DarwinNE wrote: ↑Fri Apr 28, 2023 4:26 pm
Interesting. What are you measuring, exactly? The ouput DC voltage? Where, exactly on the schematic? In this version, there is a CD blocking capacitor on the ouput, C11:
I'm measuring the DC voltage at the pin of the VIC, whilst there's a TV connected to the AV DIN socket. This is so I can reproduce the horrible audio behaviour of the VIC in the FPGA I'm working on.
The graphs were produced using a limited number of data points, so I'm going to fill out the table (256 entries! Yippee!) and then graph it in different ways to see if I can refine my "acoustic model" to sound less like a kazoo being put through a meat grinder. I could use a simple lookup table, but that would use 32kb of FPGA memory, and I'm not certain I can afford to use that much.
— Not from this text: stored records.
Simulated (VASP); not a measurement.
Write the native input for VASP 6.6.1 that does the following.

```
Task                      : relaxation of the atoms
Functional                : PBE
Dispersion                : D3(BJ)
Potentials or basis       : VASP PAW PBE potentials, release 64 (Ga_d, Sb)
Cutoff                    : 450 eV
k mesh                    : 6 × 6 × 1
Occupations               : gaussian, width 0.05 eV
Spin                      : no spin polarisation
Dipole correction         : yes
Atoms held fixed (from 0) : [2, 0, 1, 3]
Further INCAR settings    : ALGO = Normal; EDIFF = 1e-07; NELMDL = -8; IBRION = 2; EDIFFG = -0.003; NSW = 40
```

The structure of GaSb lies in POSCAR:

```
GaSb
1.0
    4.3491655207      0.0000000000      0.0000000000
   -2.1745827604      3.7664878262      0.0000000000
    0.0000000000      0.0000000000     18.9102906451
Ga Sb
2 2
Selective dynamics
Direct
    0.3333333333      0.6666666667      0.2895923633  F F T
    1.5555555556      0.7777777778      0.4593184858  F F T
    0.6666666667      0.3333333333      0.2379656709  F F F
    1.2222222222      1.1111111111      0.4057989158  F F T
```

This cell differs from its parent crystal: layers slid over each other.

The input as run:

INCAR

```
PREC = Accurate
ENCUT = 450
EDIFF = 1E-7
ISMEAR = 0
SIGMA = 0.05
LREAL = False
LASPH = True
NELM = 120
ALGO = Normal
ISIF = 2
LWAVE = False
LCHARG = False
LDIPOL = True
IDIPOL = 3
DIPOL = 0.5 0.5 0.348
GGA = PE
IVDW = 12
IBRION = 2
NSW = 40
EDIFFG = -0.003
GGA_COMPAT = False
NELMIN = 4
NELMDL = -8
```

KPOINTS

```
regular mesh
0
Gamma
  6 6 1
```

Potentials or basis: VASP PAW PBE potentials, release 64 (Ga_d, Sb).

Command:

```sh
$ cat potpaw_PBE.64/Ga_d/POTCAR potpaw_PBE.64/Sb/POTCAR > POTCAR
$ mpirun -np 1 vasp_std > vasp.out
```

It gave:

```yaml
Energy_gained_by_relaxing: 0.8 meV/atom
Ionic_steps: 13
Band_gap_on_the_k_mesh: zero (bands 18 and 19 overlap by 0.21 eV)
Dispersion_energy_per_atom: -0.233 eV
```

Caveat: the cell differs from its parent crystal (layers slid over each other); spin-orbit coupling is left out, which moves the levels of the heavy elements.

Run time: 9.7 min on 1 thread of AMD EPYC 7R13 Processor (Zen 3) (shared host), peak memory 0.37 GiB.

Each voice has three output states:
- Disabled (doesn't contribute anything to the output signal)
Low, which drives the output signal lower by a modest amount
Hi, which drives the output signal higher by a less modest amount.
There's a steady DC offset of around 2.4V, and the volume control adds Vol/10 volts to the output regardless of what the voices are doing - even if they're all disabled. It the 0..15 value of the volume control is used as a multiplier of ((number of high outputs * high scale factor) - (number of low outputs * low scale factor)), so the final sound equation I WAS using was
2.4 + vol/10 + nHI * HIscale * vol - nLO * LOscale * vol
This sounds awful. Hence my desire to map the whole range, graph them all and scrutinize what I'm doing wrong (because I am doing this wrong - it makes sounds at the right frequency, but the clipping is badly wrong, so everything coming out of the speaker is clipped. I'm fairly certain that my fixed-point arithmetic in the FPGA is wrong, plus the scaling of "output voltage" to "value to poke into the DAC" might be another issue.